ANREV starts first Asian non-listed RE funds index

Revealing the first findings of the index, the Asian Association for Investors in Non-listed Real Estate Vehicles (ANREV) said that non-listed real estate funds in Asia produced a return of 9.8 percent in 2010.

The Asian Association for Investors in Non-listed Real Estate Vehicles (ANREV) has launched the first “industry performance measurement tool” for non-listed real estate funds in Asia.

Almost one year after revealing its plans for the index, the association announced today its initial findings from the contributions of 50 funds which show that Asian non-listed real estate funds in Asia returned 9.8 percent in 2010.

ANREV, which now has 138 members from 14 different countries, announced the launch of the index today in the same week it held its yearly conference in Hong Kong.

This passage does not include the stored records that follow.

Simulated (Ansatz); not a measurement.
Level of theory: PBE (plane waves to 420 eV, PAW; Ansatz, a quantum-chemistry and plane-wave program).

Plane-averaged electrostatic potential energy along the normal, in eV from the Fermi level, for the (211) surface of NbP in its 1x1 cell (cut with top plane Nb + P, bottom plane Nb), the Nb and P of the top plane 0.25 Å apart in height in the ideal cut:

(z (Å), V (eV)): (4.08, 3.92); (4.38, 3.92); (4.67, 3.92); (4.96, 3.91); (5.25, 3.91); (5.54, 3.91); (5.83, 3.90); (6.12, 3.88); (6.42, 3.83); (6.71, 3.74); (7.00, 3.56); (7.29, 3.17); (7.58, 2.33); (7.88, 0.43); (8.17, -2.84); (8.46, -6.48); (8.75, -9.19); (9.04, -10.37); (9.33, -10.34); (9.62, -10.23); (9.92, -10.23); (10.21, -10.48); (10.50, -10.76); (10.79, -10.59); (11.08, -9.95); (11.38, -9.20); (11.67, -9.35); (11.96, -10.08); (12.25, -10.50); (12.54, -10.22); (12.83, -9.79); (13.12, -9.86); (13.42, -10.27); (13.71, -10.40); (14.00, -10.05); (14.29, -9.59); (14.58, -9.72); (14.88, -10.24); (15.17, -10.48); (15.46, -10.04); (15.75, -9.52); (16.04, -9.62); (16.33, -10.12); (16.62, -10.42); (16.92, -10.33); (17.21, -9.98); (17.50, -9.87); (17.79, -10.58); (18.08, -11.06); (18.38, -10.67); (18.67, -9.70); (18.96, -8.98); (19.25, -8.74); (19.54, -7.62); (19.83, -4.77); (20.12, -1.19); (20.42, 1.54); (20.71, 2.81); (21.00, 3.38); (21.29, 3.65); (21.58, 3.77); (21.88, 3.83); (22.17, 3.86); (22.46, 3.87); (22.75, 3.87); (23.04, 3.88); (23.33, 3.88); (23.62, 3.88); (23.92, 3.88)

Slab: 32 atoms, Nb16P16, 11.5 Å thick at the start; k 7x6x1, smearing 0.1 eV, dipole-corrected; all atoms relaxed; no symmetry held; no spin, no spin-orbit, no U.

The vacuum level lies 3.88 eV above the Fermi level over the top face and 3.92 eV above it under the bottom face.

Based on a model used by its European affiliate INREV, the ANREV Index measures annual net asset value-based performance taking into account the effect of fees and leverage. The Index, which is not frozen to allow for the initial sample size to expand over time, is using data that stretches back to 2006.

Chris Reilly, director of property Asia for Henderson Global Investors, and chairman of the ANREV Performance Measurement Committee, said: “It is interesting to have a set of performance figures for the industry as a reference point, but the more important achievement is this first step to providing investors with a reliable and meaningful measurement tool.”

He added: “The index was an important initiative highlighted as a priority by ANREV investor members. They know that investment capital can more easily flow to sectors where performance can be better evaluated and understood.”

The positive initial performance figure of 9.8 percent compares favourably to the -15.9 percent returned in 2009, ANREV said.

The positive result came despite “underperformance” in the Japanese market “which continues to cause a drag on overall returns,” the association said. With Japan taken out of the picture, the return for 2010 from Asia funds was 17.6 percent. In isolation, Japan returned -17.6 percent for the same period.

ANREV highlighted, however, that Japanese funds accounted for 45 percent of the overall sample pool’s assets. “This shows both the importance of the Japan market for investors due to its size and relative maturity in the region but also the impact that it can have on portfolios as it continues to underperform.

ANREV apportioned blame for Japan’s poor performance to the “negative impact of leverage in a falling market” – the five-year average leverage level in Japan was 73 percent compared to 44 percent in the rest of Asia.

Other than the Japanese funds which participated in the index, Singaporean funds accounted for 14.8 percent and Chinese funds accounted for 12.9 percent.